Firstly I operate the 'Lamp Test' button. This does just that when pressed all the lights should illuminate, and the audible warning sounds.
Next is the Brake test. This is done using various combinations of the Safety Brake Feed switch and the buttons on the Brake Test panel. If all is as it should be, I can 'sign off' the train log. As I do this I also have a quick look to see if any past niggles have been recorded they can act as a warning that there may be some minor fault.
Now it's on to the left hand side. Are the 'Weak Field' and 'Coasting Control' switches set correctly?
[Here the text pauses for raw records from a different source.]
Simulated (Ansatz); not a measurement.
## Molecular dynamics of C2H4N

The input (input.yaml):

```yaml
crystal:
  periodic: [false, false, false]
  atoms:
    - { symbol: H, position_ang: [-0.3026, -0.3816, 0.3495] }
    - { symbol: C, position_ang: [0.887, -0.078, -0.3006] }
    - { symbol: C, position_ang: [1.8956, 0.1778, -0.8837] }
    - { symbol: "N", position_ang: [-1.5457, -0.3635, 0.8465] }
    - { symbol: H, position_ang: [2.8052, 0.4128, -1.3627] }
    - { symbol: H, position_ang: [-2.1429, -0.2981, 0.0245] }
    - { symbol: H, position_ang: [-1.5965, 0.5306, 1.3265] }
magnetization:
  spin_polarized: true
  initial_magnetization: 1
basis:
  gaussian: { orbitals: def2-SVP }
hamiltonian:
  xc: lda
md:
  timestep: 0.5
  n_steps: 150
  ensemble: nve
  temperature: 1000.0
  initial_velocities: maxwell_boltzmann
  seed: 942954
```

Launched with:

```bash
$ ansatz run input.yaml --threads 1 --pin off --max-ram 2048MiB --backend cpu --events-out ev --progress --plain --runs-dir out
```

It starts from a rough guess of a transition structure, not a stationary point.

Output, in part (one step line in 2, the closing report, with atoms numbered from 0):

Left hand side panel is the 'Heat and Vent' control cut in (it should be, irrespective of the weather, as it's thermostatically controlled), are the MA lights lit if they're not the MA's are either 'tripped' or the train is not drawing current. I operate the Passenger Alarm test to make sure that's sounding. Next I carry out a Traction Test this allows you to make sure that the trains' motors are delivering movement. Finally I operate the CSDE (Correct Side Door Enable) override and check that the doors on both sides of the train open and close correctly.
And finally I check the door panel on the back bulkhead and the MCB (Miniature Circuit Breaker) panel to make sure they're all set correctly.
And then you head off to the other end of the train to do it all again! On my walk through I have a look to make sure all the fire extinguishers are in place and correctly sealed and that the cars are generally fit for service.
So the checks are repeated. Additionally if the train is stabled on a shed road you must check to make sure the shed leads (which supply power to the end of the train that's 'off juice') have been removed. If they haven't and you move off serious damage will occur to your train, the leads, and other trains nearby and to the shed too! You will not be popular
So, back to the front of the train and wait for the depot shunter to call you down to leave the depot. While waiting I usually do a few bits like put my Hi-Vi back in my bag and prepare my mug to make a coffee at either Ealing Broadway or Acton Town, depending on which direction I'll be going. When he does you'll follow his instructions, depending on where in the depot you are, but in all cases you arrive at an outlet signal. This is a shunt signal which also confirms the 'route' that's been set for you and is operated from the Signal Centre at Earls Court (for Ealing Common Depot). When the signal operator is ready for you to depart the signal clears and away you go. At this point the train radio automatically switches from the depot channel to the Line channel.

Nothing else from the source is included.